[reposted with updates for our next LDV Vision Summit May 24 & 25, 2016 in NYC.]
Every day, there are many hackathons, startup competitions, and events around the world with different styles, focuses, attendees, locations, and goals.
I invest in entrepreneurs at a very early stage and mentor many other entrepreneurs via accelerators such as 500, Seedcamp, Founders Institute and NYSeed. Entrepreneurs from different countries frequently ask if they should attend a conference or compete in a competition or a hackathon.
My question to them is always the following: Will that event help your reach your goals?

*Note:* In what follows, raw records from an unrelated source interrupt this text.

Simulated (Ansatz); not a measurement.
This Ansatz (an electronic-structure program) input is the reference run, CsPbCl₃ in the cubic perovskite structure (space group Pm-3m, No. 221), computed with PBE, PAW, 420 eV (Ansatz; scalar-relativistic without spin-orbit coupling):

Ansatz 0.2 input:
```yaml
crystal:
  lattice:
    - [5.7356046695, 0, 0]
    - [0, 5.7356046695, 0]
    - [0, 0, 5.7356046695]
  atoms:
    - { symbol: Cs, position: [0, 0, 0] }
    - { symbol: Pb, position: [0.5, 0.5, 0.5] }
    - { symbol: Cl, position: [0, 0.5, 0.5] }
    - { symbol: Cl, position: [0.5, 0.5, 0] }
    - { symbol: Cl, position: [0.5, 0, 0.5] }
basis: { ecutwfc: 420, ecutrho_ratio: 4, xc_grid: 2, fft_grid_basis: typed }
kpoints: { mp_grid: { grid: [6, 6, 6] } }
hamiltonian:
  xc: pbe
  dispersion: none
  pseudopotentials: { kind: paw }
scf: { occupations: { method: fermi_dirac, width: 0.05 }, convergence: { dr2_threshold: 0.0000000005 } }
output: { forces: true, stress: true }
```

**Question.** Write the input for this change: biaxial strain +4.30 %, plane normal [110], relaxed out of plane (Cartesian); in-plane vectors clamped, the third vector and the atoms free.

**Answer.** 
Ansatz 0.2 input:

Events are great places to meet co-founders, clients, and investors. In addition to networking, competitions and hackathons are also great opportunities for you to prove your brilliance and skills with a prototype, algorithmic solutions to computer vision challenges, or visions for a new startup. Investors, co-founders, recruiters, and clients are always looking for the best people, and we all have the problem of filtering out the noise to find the high-quality signals. Surpassing other competitors to make the finals and possibly win is another valuable validation to help rise above the masses.
The worst thing you can do is sit behind your computer or in the audience and do nothing. It’s easy to say, “I had that idea years ago,” but maybe you didn’t do anything about it. Maybe you didn’t take a risk to prove yourself. If nobody knows, then it never happened -- very similar to the fact that nobody can hear a tree fall in the forest unless you are watching it fall.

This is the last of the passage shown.